# perf record -e instructions:ppp ./br_instr a
# perf record -c 100000 -e instructions:pp ./br_instr a
To emulate guest PEBS facility for the above perf usages, we need to
implement 2 code paths:
1) Fast path
This is when the host assigned physical PMC has an identical index as
the virtual PMC (e.g. using physical PMC0 to emulate virtual PMC0).

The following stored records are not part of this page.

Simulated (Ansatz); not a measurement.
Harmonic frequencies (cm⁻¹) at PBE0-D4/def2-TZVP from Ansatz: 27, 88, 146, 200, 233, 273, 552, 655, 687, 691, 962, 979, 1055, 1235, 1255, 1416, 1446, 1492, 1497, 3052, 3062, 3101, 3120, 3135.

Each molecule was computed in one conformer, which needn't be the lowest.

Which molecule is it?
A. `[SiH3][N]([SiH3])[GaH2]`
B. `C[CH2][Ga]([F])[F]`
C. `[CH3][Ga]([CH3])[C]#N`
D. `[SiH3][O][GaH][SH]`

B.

This path is used in most common use cases.
2) Slow path
This is when the host assigned physical PMC has a different index
from the virtual PMC (e.g. using physical PMC1 to emulate virtual
PMC0) In this case, KVM needs to rewrite the PEBS records to change
the applicable counter indexes to the virtual PMC indexes, which
would otherwise contain the physical counter index written by PEBS
facility, and switch the counter reset values to the offset
corresponding to the physical counter indexes in the DS data structure.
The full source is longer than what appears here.